Substantive Law Study Support

Intellectual Property Law

Chapter 14 Lecture Notes

Major points addressed in the chapter materials include the following:


1. Registration (or preregistration) of a copyright is a requirement for initiating an action
for infringement (although registration is not required for works not originating in the
United States or for VARA works). Thus, although registration is not required to
obtain copyright protection for a work, the failure to register will preclude a copyright
owner from seeking redress for infringement.


2. Anyone who violates any of the exclusive rights of a copyright owner (such as the
right to reproduce, adapt, perform, distribute, or display the work) is liable for direct
infringement.


3. To prevail in an infringement action, a plaintiff must prove two things: his/her
ownership of the copyright and copying or some other impermissible invasion by the
defendant of one of the exclusive rights afforded to copyright owners.


4. Ownership is fairly easily established. A party may prove ownership by
demonstrating authorship of the work or that the copyright has been transferred to
him/her.


5. If copyright has been transferred (in writing) to another, that party is now the owner
of the transferred rights and can bring an infringement action. Thus, if the copyright
owner has transferred rights to perform the work and the work is infringed by
impermissible performance, the transferee may bring the action; however, if the work
is infringed by unauthorized distribution, the original author’s rights have been
infringed and he/she is the proper plaintiff. If a copyright owner has transferred rights
to another and yet retains some rights in the work (such as the right to collect
royalties on the work), the rights of both parties have been infringed.
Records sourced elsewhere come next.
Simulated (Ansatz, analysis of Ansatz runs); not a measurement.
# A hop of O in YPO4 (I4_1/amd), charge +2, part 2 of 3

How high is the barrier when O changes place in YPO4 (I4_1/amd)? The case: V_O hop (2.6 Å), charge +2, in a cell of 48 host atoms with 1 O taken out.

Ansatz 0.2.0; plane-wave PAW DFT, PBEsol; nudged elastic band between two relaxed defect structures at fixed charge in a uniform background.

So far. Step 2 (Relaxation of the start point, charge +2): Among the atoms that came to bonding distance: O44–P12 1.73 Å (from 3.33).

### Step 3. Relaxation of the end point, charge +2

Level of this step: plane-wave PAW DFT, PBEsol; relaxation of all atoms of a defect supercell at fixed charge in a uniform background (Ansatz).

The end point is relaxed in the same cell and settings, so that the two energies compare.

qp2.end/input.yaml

6. Copying may be proven by direct or indirect evidence. Direct evidence exists when
the defendant admits copying or an eyewitness can testify that copying took place.
Because it is usually very difficult to show direct evidence of copying, most cases
rely on indirect or circumstantial evidence of copying, which requires proof of two
elements: that the defendant had access to the copyrighted work and that there is
substantial similarity between his/her work and that of the defendant. The infringing
work must derive from the copyrighted work. An independently created work cannot
infringe even if it is identical to the plaintiff’s work.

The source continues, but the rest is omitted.